Fail fast and noisily creates more resilient software

If you ask me what is the one single secret of writing reliable and maintainable software, I’d say “Let your code crash noisily and fast.” A corollary of this is “defensive programming is a practice that is wrong.”

Erlang is the programming language that Ericsson created to build the telecom systems that needed to be always available. Counterintuitively, one of the key principles of Erlang is “let it crash”, which means that instead of trying to handle every possible error, you should let your processes fail and restart them in a known good state.

The view is that you don’t need to program defensively. If there are any errors, the process is automatically terminated, and this is reported to any processes that were monitoring the crashed process. In fact, defensive programming in Erlang is frowned upon. This is a very different approach from most programming languages, where the common advice is to “fail silently” and handle errors gracefully.

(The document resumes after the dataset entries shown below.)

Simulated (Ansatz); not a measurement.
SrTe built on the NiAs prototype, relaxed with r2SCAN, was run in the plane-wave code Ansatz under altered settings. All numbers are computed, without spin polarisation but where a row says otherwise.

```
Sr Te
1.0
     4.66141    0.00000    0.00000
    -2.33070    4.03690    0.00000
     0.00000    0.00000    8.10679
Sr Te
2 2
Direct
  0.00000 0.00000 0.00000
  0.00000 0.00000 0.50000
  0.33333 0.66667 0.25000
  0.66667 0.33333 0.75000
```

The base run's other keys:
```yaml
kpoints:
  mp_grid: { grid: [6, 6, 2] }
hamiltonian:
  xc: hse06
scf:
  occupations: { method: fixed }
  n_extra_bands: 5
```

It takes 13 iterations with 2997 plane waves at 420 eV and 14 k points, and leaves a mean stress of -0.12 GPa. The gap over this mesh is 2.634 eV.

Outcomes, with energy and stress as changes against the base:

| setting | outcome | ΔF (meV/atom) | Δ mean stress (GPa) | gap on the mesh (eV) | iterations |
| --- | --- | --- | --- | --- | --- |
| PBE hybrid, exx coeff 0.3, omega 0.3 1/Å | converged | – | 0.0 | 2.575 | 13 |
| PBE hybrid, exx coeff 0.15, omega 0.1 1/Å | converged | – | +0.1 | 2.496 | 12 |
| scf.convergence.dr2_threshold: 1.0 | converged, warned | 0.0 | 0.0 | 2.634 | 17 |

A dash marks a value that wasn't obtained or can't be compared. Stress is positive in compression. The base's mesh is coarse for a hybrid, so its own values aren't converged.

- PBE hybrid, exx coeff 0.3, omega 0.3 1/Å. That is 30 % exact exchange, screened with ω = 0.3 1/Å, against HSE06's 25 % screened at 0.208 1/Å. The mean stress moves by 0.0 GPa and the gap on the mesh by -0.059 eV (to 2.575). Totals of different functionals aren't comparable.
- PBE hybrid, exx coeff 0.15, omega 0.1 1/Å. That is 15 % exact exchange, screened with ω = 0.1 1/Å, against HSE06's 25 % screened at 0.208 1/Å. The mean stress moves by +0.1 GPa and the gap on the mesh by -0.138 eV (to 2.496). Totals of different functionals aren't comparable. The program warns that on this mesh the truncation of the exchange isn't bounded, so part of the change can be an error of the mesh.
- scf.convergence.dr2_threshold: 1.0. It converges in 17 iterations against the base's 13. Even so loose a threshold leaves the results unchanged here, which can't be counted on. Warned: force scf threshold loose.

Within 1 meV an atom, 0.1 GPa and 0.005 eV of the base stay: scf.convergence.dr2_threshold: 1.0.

The philosophy is not just to write code without error checks and expect higher-level supervisors to save the day; it is to avoid defensive coding, namely to detect and correct what is appropriate, and allow other errors to cause process termination and propagate up to the supervisor. If the supervision hierarchy is well-designed, you can end up with an extremely fault-tolerant system. That’s in addition to other fault-tolerance techniques such as hardware redundancy.

In the age of AI, with a clear traceback of what went wrong, and with the AI automatically adding tests and fixing bugs, the “fail fast and noisily” approach enables resilient systems that are easy to maintain. You just need to get the architecture pieces right, and watch the AI do its magic.